POSTCOLONIAL TRENDS IN POST-SOVIET CULTURE AND LITERATURE
DOI:
https://doi.org/10.56525/0hjpbb88Keywords:
postcolonialism, colonialism, culture, imperialism, post-Soviet, literature, USSR, world literature, emigration, national identity, center-periphery, cultural imperialismAbstract
Post-colonialism has become a popular and important theory for literary studies today. Culture is not only a key factor in defining this literary theory, but also an important point in distinguishing post-colonialism from imperialism, colonialism, and neocolonialism. As we know, postcolonialism is mainly concerned with the study of colonized cultures, intercultural struggle, and the intersection of cultures. Culture has been an important concept for research since the beginning of this literary theory. Postcolonialism has three predecessors and important theoretical foundations. These are Antonio Gramsci (1891-1937) and his cultural hegemony, Frans Fanon (1925-1961) and his voice of racist culture, and Michel Foucault (1926-1984) and his theory of power and discourse. Gramsci's cultural hegemony argues that a culturally diverse society can be controlled or dominated by one social class. Fanon's personal experience as a black intellectual in a white world, especially the confusion he felt from his first encounter with racism, strongly shaped his psychological theories of colonial culture, which are mainly expressed in Black Skin, White Masks (1952). And Foucault's theory of power and discourse often serves as the basis for the dominance of one culture over another, a theory that Edward Said uses extensively in his Orientalism and Cultural Imperialism.

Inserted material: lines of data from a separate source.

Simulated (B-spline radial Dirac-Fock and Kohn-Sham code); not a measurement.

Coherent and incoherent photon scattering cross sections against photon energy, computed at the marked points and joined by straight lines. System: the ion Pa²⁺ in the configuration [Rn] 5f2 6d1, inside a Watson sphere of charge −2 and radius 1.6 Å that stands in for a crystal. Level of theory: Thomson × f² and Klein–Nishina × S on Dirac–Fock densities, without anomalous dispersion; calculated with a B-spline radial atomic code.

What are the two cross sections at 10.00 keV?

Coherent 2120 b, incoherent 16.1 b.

Postcolonialism, as a literary criticism, differs from imperialism, colonialism, and neocolonialism in its focus on culture. It is a combination of literary studies and cultural studies, and offers new perspectives for rereading literary works from a cultural perspective. The appropriation of postcolonialism, especially its cultural factors, will in turn have a long-term impact on the study of world literature.